For example, he states [3, p. 361], “a momentum eigenstate. . . represents the ensemble whose members are single electrons each having the same momentum, but distributed uniformly over all positions”. Also on p. 361 of ref. [3], he says, “the Statistical Interpretation considers a particle to always be at some position in space, each position being realized with relative frequency u/i(r)~2in an ensemble of similarly prepared experiments”. Later [3, p. 379] he states, “there is no conflict with quantum theory in thinking of a particle as having definite (but, in general, unknown) values of both position and momentum”.​

I'm very surprised by this. Could it be that in 1970, when this was written, Ballentine still didn't understand Bell's theorem? (Bell's theorem was published in 1964).

From what I've read in Bohm interpretation both momentum and position of a particle are precisely defined at all times, we just cannot *know* both of them at the same time for practical reasons, since Bohm interpretation agrees with Bell I think the statement you quote is fine.

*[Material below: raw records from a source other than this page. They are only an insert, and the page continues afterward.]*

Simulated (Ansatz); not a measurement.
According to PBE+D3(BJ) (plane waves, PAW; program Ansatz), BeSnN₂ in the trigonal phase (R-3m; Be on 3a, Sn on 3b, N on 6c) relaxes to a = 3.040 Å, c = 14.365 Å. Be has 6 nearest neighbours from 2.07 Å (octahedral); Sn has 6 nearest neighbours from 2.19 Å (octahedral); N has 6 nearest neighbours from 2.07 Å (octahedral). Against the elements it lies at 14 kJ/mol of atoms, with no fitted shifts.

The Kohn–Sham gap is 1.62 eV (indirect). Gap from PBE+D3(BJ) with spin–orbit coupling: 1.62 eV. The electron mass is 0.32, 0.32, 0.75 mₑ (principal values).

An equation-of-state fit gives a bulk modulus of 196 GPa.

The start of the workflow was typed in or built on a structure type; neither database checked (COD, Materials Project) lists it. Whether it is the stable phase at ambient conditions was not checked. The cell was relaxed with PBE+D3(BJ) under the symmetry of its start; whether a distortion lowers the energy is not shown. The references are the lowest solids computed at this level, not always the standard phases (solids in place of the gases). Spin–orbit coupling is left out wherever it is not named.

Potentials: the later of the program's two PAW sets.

As for ensemble interpretation (my personal favorite (without PIV) since it doesn't postulate anything beside what can be directly verified by experiments) as was stated the main difference from CI is that according to ensemble QM cannot say anything about individual events and is only applicable to ensembles. And yes it is open to hidden variables (which I also think is the way to go - the next successful theory of matter will be based on contextual hidden variables ;)
 
  • #52


PTM19 said:
From what I've read in Bohm interpretation both momentum and position of a particle are precisely defined at all times, we just cannot *know* both of them at the same time for practical reasons, since Bohm interpretation agrees with Bell I think the statement you quote is fine.

I think Bohm formulation agrees with Bell's test because it's nonlocal.

What surprises me in Ballentine's book is that he thinks that the violation of Bell's inequality rules out only locality, due to Stapp's analysis.